Like personally, i find it much mroe easy to beat players who are stornger. why? because i find their moves more rpedictable and i can read them mroe easily. I can provoke a mistake from a strong palyer. Against some oblivious players I dont knwo how to do this, i jsut have to wait for it.

 The OP's question isn't really about Chess. It's just basic probability theory: Given the information that a player with the white pieces has a 55% chance of winning (no other information given about the player's skills &c.), and that a specific player A has a 60% chance of winning over another player B, what can we say about A's chance of winning if we are told that A will have the white pieces?

DavidPeters2

As the question indicates the two are independent, I think the answer is 65%. One condition gives a 5% advantage, the other 10%. Both apply to the same event ergo 65%. Overly simple by me probably. 55-60% chance of winning though? No draws?

X_PLAYER_J_X

I agree with Fiveofswords first paragraph completely.

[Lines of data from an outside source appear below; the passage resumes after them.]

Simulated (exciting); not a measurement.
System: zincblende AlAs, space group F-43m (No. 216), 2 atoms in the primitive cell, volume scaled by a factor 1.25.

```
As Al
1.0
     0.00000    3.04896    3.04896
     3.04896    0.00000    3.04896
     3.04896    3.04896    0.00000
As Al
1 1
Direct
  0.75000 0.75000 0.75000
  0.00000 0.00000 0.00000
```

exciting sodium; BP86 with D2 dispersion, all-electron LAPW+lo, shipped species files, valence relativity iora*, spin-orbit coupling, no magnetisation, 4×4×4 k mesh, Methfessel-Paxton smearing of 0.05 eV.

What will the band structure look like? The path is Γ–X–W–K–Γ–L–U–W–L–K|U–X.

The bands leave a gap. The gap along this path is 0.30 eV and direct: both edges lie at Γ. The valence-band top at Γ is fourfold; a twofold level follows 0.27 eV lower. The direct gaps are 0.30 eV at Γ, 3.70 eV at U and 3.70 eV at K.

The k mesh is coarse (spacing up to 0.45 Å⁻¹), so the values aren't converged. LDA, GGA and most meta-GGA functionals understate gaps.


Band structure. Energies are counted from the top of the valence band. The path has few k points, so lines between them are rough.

His second paragraph was more of a personal opinion lol.

Fiveofswords first paragraph is correct!

You can not measure in such terms.

You are trying to factor human percentages.

However, You can not use those factors because the position is what needs to be measured in order for 1 side to win, lose, or draw.

 

For example in the below diagram:

Lets say Magnus Carlsen is playing white in the above position.

Magnus Carlsen is ranked 2800+

The opponent who is playing black is my little cousin.

He is ranked 1200+

Magnus is using the white pieces and is the highest ranked chess player in the world.

What percentages do you give him to win with the white pieces here?

The simple fact of the matter is it is impossible for him to win with the white pieces here.

All he can do is draw or lose!

The position is beyond the point of recovery!

Which is why you can not measure chess in such human/player terms!

 

You have to base the measurement on the line/position!

In which case that math percentage has already been done!

They use Math statistics to find the winning percentages of a position.

Your answer lies in the knowledge of chess databases.

 

http://www.chess.com/explorer

 

http://chesstempo.com/game-database.html

 

http://www.365chess.com/opening.php

Sqod
X_PLAYER_J_X wrote:

Magnus Carlsen is ranked 2800+

The opponent who is playing black is my little cousin.

He is ranked 1200+

Magnus is using the white pieces and is the highest ranked chess player in the world.

What percentages do you give him to win with the white pieces here?

The simple fact of the matter is it is impossible for him to win with the white pieces here.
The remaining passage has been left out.